Unicorn Farts Or What's A Good Perfume For Teenagers?

When I was in my late teens, my Mum purchased me a bottle of perfume for Christmas.

I didn't wear perfume other than occasionally dabbing myself with some White Musk from the Body Shop as I was really a non-make-up wearing or caring or even a perfume wearing or caring teenager. It was, of course, a big surprise, but a good one and I was thrilled with my new perfume.

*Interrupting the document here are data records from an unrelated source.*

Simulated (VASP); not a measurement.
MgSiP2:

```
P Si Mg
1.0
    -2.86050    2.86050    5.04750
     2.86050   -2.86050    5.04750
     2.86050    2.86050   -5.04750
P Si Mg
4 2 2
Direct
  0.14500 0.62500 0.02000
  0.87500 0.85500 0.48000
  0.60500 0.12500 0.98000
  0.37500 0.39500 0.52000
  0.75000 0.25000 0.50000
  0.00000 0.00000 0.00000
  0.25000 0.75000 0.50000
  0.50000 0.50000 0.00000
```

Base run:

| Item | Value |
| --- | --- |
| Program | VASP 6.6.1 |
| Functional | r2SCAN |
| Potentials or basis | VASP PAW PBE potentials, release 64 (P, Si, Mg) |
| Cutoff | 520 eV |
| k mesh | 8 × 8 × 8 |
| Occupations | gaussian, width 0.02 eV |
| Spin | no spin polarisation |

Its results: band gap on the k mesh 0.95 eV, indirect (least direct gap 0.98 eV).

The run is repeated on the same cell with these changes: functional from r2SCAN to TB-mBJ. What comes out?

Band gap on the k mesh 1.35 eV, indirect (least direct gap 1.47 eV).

The perfume that she picked for me (and my sister as she got a bottle too) was Escape by Calvin Klien and has become the only perfume that I ever wear. I'm normally a little heavy handed with the scent, but meh, who cares as long as it's not so overpowering it knocks you out as soon as you walk into the room I'm sitting in!

PippaD and Top Ender not falling over from a perfume!


So, what's this got to do with the teenagers of today?

Well, I'm specifically thinking about Top Ender here, she's also not that bothered about make-up or perfume, but I was thinking the other day about how Top's appreciates the finer things in life and I thought that she might appreciate a bottle of scent. Even though I still rarely wear make-up, a splash of perfume each day makes me feel more dressed, even if I'm just in jeans and a t-shirt!

I talked to Top Ender about this and she raised an eyebrow at me. The meaning was clear "I don't do perfume, so why are you asking me?". I persevered, however. Well, I think you'd suit a light and sweet floral scent. Not something as heavy as mine, but something young and girly.

Top Ender raised her eyebrow at me again. This time the meaning was less clear, so she vocalised her thoughts.

"Mum, Are you trying to make me smell like a Unicorn's Fart?"

Much hilarity ensued, but we came to the agreement that if I could find a perfume that would suit Top Ender OR smelt like a Unicorn's fart she would happily wear it.

So Internet I'm turning to you. What perfume can you recommend as being great for Top Ender to wear?